From Google:
PLEASURE: a feeling of happy satisfaction and enjoyment.
HAPPY: feeling or showing pleasure or contentment.
I like the circularity of these two definitions. It seems accurate to me.
TRANQUILITY: calm.
Tranquility is something valuable for an Epicurean to strive for. However it is a tool, not a goal. Tranquility allows access to subtleties of sensation, prolepses and feelings, which can lead one to greater wisdom.
MEANING
“They say also that there are two ideas of happiness, complete happiness, such as belongs to a god, which admits of no increase, and the happiness which is concerned with the addition and subtraction of pleasures.” Sayings About the Wise Man, Bailey translation
What exactly is godlike happiness and how does a person achieve it? Could it be that "meaningful" pleasures and "general" pleasures are two types of pleasure equal to these two types of happiness in the above quote? I think that we’ve determined pretty conclusively that pleasure is pleasure. But lately I’ve been trying to dig deeper into how best to pursue pleasure as my primary goal, and I’m noticing that some pleasures fill my cup fuller than others and that these pleasures seem to involve what I see as meaning. For me, this is a sense of understanding and connection, sometimes to the “big picture.” I realized this as I was pondering why some of the things that have motivated me in the past are no longer of interest. Comparing these past pursuits to current interests, the link seemed to be that the strongest desires and pleasures came from activities that gave/give me meaning. This seems pretty obvious. It’s also obvious that each person has things which are meaningful specifically to them, so meaning is not a prescription but something to find for oneself, using the Canon, and to act on using the Canon as well.

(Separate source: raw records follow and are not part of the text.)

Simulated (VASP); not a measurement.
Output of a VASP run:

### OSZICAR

Part of where this is coming from is my recent condensed reading of Plato’s Republic. I was thinking about how the Physics of Epicurus has evolved into the predominantly accepted version of science, while the Canon and Ethics have largely disappeared from the general culture. Why? In propagating “noble lies,” Forms and other nonsense, religions and Platonists stole meaning from reality and marginalized any reality-based philosophy. So to compete with religion and Platonism, we need to take back meaning and place it where it belongs, which is in reality and hence in Epicurean philosophy.
This emphatically does NOT imply that there is a universal meaning: that is incompatible with EP. This refers to the meanings proposed by science, by psychology, by Victor Frankl and others who realized that meaning is individual. I’m suggesting that Epicurus recognized this, and that a major reason why his philosophy thrived for so long and so widely is that it gave people a means and a context in which to find and pursue lives of meaning on their own terms.
As a proselytizing tool, "individually meaningful pleasure" might be more compelling than "pleasure."
At the point of individually choosing which desires to prioritize is where it seems helpful to distinguish between meaningful and general pleasures. Beyond that, pleasure is only measured by the fullness of the cup.
Would this be considered higher and lower pleasures? Is that valid? Does meaning usurp pleasure as the goal in this interpretation? Would pleasures of meaning be natural and necessary pleasures as opposed to vain pleasures? No, because vain pleasures/desires cause more pain than pleasure; "general" ones don't necessarily. Isn't that distinction higher and lower pleasures? But higher and lower is determined by the individual their circumstances, not as a universal.
Caring for a parent or spouse with Alzheimer's is a duty, not a pleasure. It can involve random moments of pleasure. It can also involve love and connection, which give it meaningful pleasure. Is this meaningful pleasure a higher or more godlike pleasure than the random moments of pleasure?